He said while he was serving time he helped make the signs.

“I cut some rebar that was used for sheriff’s campaign signs,” he said.

He said cell phone pictures sent to News Channel 4 were snapped behind jail walls in the maintenance shop.

The trustee said it’s proof inmates worked on parts for the signs; once in June and another time in July.

However the pictures did not show anything that said Whetsel’s name.

Inmates are allowed to clean buildings, pick up trash along the freeway and other tasks that benefits Uncle Sam, not anyone else.

Criminal Defense Attorney Roger Creecy said, “As long as it is for a governmental entity they’re not allowed to work on private property. Outside of that it becomes a crime and it’s a felony.”

The inmate said he didn’t see any actual signs with Whetsel’s name on it inside the jail but believes it was the same rebar he cut and spray painted.

Sheriff Whetsel said these claims are unverified and the inmate is mistaken.

Sheriff Whetsel declined to comment but shared a letter his office sent to the District Attorney’s Office and OSBI.

The sheriff confirms work was done on the signs in the detention center but said it’s not what the inmates say happened.
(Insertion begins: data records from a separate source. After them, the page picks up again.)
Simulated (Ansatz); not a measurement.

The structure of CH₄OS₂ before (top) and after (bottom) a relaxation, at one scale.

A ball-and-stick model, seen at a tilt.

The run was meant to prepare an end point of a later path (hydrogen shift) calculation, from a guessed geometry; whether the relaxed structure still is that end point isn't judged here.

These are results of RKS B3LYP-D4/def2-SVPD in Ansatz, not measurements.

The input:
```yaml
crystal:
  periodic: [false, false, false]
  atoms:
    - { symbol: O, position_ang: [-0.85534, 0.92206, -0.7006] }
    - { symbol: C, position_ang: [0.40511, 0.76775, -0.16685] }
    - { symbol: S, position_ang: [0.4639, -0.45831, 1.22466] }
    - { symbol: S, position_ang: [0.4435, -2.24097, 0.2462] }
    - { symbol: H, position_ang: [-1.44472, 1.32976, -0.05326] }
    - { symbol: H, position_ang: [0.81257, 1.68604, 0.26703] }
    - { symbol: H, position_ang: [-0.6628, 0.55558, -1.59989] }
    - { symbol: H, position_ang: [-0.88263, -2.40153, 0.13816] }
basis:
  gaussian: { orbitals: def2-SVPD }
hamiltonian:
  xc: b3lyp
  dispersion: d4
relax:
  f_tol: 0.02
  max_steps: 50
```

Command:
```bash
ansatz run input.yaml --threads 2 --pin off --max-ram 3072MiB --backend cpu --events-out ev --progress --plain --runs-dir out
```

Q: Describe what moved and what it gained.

“A longtime loyal employee picked up rebar purchased by my campaign and cut it at the detention center with a saw he owned personally but allowed the jail to use. On the first occasion no one other than that employee handled the rebar. The second time, an employee indicates that a trustee voluntarily painted tips and is unsure about any trustee cutting rebar,” Whetsel said.

Also in the letter, Sheriff Whetsel takes full responsibility and said he did replace the old spray painted that was worth less than $20.

So is this a case of an officer of the law using inmate labor for personal gain or just punches thrown in a political fight in the heart of campaign season? You decide.